Fearful of transportation to the new SS concentration camps, Wiesenthal cast about for a means of saving his wife. He struck up a bargain with the Polish Underground, Armja Krajowa, (AJ;) he agreed to furnish maps the partisans needed for sabotage in return for forged documents showing Cyla was Aryan. In this fashion, the Jewish Cyla Wiesenthal became the Christian Irena Kowalska. In a wintery night a member of the AJ smuggled her out of the camp to Warsaw, where she was provided shelter by an architect in exchange for serving as a nanny. To those who questioned, she explained she was the wife of a Polish officer, prisoner of war of the Russians. Her blonde hair and gray-blue eyes, coupled with fluency in Polish, lent truth to the lie.

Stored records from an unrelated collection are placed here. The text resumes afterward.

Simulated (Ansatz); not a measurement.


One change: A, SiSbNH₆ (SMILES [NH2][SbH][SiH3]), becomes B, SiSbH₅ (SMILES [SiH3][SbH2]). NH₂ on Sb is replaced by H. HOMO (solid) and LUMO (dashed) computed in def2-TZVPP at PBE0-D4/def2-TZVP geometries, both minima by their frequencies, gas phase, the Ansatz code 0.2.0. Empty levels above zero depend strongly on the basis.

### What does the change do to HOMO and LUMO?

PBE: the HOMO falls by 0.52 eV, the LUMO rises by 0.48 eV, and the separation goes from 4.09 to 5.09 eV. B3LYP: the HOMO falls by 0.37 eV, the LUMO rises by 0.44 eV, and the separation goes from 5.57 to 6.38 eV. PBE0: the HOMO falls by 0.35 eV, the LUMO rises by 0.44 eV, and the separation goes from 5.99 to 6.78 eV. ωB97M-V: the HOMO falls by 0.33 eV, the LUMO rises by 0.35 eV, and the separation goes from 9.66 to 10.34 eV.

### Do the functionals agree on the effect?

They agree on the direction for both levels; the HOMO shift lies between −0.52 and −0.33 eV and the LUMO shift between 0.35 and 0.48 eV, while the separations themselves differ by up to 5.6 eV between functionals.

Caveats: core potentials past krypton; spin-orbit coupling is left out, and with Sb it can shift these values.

By June 1943 conditions deteriorated in Warsaw as the Gestapo subjected nonpermanent residents of the city to arbitrary arrests. Desperate to elude capture and to see Simon, Cyla took a train to Lvov where she hid for two days and nights in the ladies’ toilet stall. One evening, Wiesenthal was called to the camp fence and discovered Cyla on the other side. The Polish Underground helped once more and they arranged passage for her to a small apartment at 5 Topiel Street in Warsaw where she was given a bed in a kitchen which she shared with rabbits. In the meantime Simon was deported to the notorious Mauthausen concentration camp in Austria. Desiring death on his own terms, he slashed his wrists. The Nazi in command saved him with the words, “A Jew should never die when he wishes. Only when we wish.” Cyla was contacted by a member of the Underground who mistakenly informed her Simon had perished. Shortly afterwards she was deported, as a Pole rather than a Jew, to forced labor in a munitions plant in the Ruhr. Had she been identified as a Jew, she would have been sent to a death camp. In Mauthausen, Simon encountered an inmate from 7 Topiel Street who informed him no one had survived the street’s destruction during the Warsaw Ghetto Uprising. Not wanting Simon to harbor fool’s hope he explained, “There is no hope. Topiel Street is one big mass grave.” Later Simon recalled, “That night I went to sleep a widower.”
Cyla was liberated by the British on April 11, 1945 and returned to Poland; a few weeks later Simon was liberated by the Americans and travelled to Austria. As soon as he had regained his health, his six foot frame under a hundred pounds, he wrote to the Red Cross in Geneva to inquire about his wife and was informed she was deceased. In a nod to fate, he was perusing the lists of survivors when he saw the name Dr. Biener, who had attended school with Simon and Cyla, was living in Kracow. He wrote the physician a letter, requesting he search for Cyla’s remains in the rubble of Topiel Street so he could arrange a proper burial. In the meantime, Cyla was also in Kracow and bumped into an acquaintance from Buczac who told her Dr. Biener was also living there, in an apartment a few streets away. The physician had just received Simon’s letter when his doorbell rang. When he saw Cyla on the other side he gasped, “But you’re dead!”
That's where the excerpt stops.